It was all going swimmingly. I’d shipped the oars and the Ship’s Dog and I were floating along the Forth and Clyde canal, watching the reflections ripple across the old stone bank and listening to the birdsong.
(Actually the Ship’s Dog was too busy lazing in the stern of my Mirror dinghy to bother about the banks or the birds.)
And then, disaster struck!
I did know that the forward transom (as the rounded triangle at the end of the bow is called) had a line of fracture running along parallel to the deck and up to the top rail. When I’d bought the boat, I’d seen it had been repaired at some point and a mate had just filled in the cracks with some epoxy (very strong glue) and we’d hoped for the best. I remember him saying something about having either some resin or some hardener left over, and me being surprised – as it said to mix them equally on the tin.

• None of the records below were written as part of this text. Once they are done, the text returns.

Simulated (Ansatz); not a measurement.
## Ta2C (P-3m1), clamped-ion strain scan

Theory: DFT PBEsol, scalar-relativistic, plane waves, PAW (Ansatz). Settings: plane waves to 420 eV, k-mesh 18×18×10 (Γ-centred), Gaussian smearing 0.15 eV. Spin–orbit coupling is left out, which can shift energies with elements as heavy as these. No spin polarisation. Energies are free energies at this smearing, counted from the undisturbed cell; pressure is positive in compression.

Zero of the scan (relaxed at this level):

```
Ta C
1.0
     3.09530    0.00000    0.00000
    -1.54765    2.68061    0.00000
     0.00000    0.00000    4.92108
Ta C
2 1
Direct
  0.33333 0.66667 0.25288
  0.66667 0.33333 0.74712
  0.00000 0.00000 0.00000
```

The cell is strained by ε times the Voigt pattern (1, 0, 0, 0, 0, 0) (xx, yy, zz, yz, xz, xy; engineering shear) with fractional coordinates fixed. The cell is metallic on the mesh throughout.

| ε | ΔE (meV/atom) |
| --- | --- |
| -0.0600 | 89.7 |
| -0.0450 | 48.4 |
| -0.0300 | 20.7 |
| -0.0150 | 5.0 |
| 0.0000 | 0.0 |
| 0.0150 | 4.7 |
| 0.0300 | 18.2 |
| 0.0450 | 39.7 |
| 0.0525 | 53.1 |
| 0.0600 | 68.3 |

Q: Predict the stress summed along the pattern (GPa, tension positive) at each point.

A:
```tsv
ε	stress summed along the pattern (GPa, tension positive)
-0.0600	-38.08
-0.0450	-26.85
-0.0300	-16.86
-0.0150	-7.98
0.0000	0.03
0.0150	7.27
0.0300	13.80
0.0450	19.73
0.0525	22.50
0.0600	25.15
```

Now, the original fracture, resulting rotten wood, the weakness of the epoxy mix (maybe on both occasions) and my impatient hauling on the bow rope to drag the boat onto the trailer (which doubles as a launching trolley) instead of positioning it correctly in the water so it would just float on – all combined disastrously and the bow broke.
I was not happy. Would I have to sell my beloved wee boat, Harmony, after only a few months of ownership – and most of them over the winter? I couldn’t afford a professional, so I emailed a Glasgow charity that specialises in boatbuilding but they failed to reply. I could have phoned them but, at that point, I was getting over the initial shock and decided to take up the challenge myself.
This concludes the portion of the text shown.